This time, I’m looking at “Denoising Diffusion Probabilistic Models”, often referred to as DDPM. The paper presented impressive image generation results using diffusion models, a class of models inspired by non-equilibrium thermodynamics.

The core idea is quite interesting: train a model to reverse a gradual noising process. You start with structured data (like an image), progressively add Gaussian noise over many steps until only noise remains, and then train a neural network to reverse this process, starting from noise and gradually denoising it step-by-step to generate a sample.

Key concepts

Forward process (diffusion)

This is a fixed, non-learned process defined by a variance schedule. At each step t, a small amount of Gaussian noise is added to the data from step t-1. This gradually corrupts the input data toward a simple noise distribution, such as a standard Gaussian, after T steps. A neat property is that you can sample the noisy state x_t directly from the original data x_0 using a closed-form equation involving the cumulative product of variances (ᾱ_t), avoiding iteration.

Reverse process (denoising)

This is the learned part. It is also a Markov chain, aiming to reverse the forward process. Starting from pure noise x_T, it iteratively predicts the distribution of the previous, less noisy state x_{t-1} given the current state x_t. Each step p_θ(x_{t-1}|x_t) is parameterized as a Gaussian whose mean and variance are predicted by a neural network, often a U-Net, that takes x_t and the timestep t as input.

Training objective (ELBO and simplified loss)

Training optimizes a variational lower bound (ELBO) on the data likelihood, similar to VAEs. This ELBO can be expressed as a sum of KL divergence terms comparing reverse process steps to tractable posteriors of the forward process. However, the authors found that a simplified objective works very well. Instead of directly predicting the mean of the previous state x_{t-1}, the network predicts the noise (ε) that was added during the corresponding forward step. The simplified objective becomes mean squared error between the true noise and the predicted noise (ε_θ). This connects diffusion models to denoising score matching and Langevin dynamics.

What I learned

Predicting noise, not the image directly

Initially, the idea of training the network to predict noise (ε_θ) was confusing. Why predict random noise? The insight is that it is not predicting any noise, but the specific noise vector ε that was sampled and added to a specific x_0 at a specific step t to produce x_t. Across all timesteps and data points, the network learns the relationship between noise patterns and image structure at different noise levels.

The simplified loss works surprisingly well

The paper proposes a simplified objective (L_simple, Eq. 14) that ignores the complex weighting terms in the full variational bound. It is just mean squared error on predicted noise. It felt like this was offloading a lot of theoretical complexity onto the neural network’s learning capacity, but empirically it led to the best sample quality. This practical simplification was a major takeaway.

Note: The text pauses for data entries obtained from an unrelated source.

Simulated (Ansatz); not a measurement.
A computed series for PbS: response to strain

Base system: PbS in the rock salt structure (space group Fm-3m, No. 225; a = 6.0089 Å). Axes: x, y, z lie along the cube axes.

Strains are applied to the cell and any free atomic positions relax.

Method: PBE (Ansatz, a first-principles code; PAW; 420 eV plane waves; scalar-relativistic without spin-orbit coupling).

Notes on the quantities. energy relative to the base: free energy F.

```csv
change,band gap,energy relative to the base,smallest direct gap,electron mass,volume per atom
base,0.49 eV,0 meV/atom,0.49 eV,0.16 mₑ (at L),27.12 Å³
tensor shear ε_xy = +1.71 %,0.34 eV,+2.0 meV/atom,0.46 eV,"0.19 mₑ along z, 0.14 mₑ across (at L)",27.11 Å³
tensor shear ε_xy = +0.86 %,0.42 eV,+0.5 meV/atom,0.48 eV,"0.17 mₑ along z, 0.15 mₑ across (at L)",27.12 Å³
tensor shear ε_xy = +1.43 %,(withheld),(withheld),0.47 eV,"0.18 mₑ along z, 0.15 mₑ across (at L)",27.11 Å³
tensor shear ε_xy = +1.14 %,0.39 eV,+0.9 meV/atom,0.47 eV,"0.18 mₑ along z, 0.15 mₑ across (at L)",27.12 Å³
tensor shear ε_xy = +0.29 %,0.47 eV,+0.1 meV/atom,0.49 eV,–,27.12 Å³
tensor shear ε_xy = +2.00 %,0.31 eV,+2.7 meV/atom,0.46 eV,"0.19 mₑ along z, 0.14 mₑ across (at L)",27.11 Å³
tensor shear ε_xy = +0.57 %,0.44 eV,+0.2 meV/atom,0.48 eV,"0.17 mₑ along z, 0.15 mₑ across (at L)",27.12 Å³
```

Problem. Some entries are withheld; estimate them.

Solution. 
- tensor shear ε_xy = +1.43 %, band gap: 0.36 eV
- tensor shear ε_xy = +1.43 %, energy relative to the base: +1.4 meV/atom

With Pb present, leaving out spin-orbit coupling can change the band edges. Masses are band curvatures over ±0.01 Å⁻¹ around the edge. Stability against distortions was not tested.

Discrete data needs care at the end

The diffusion process operates in continuous space by adding Gaussian noise, but image data is discrete, with pixel values such as 0-255. The final step of the reverse process needs special handling. Equation 13 describes how to get discrete log-likelihoods by integrating the final continuous Gaussian output over bins corresponding to each discrete pixel value. It is a necessary bridge between continuous modeling and discrete data.

Good samples, okay likelihood

The paper notes that while DDPMs achieved excellent sample quality, with SOTA FID scores at the time, their log-likelihoods were not as competitive as some likelihood-based models like flows or autoregressive models. This suggests an interesting trade-off: the diffusion process seems especially good for perceptual quality, even if it does not assign the highest probability density to training data.

Math is dense, intuition is key

The paper is mathematically dense, especially the derivations connecting the ELBO to the noise prediction objective. Following every step was challenging. But the core intuition is clear: reverse a gradual noising process by learning to predict the noise added at each step.

Connection to score matching and Langevin dynamics

The noise prediction parameterization ε_θ explicitly connects DDPM training to denoising score matching across multiple noise scales, and the sampling process resembles annealed Langevin dynamics. This provides a link to other areas of generative modeling and physics-inspired methods.

Summary

DDPMs learn to generate by reversing a fixed diffusion process. The key idea is to predict the noise added at each step, using a simplified objective that works surprisingly well.

The theory is dense, but the core mechanism is intuitive. Diffusion models trade off likelihood quality for perceptual sample quality in a way that turned out to be extremely useful.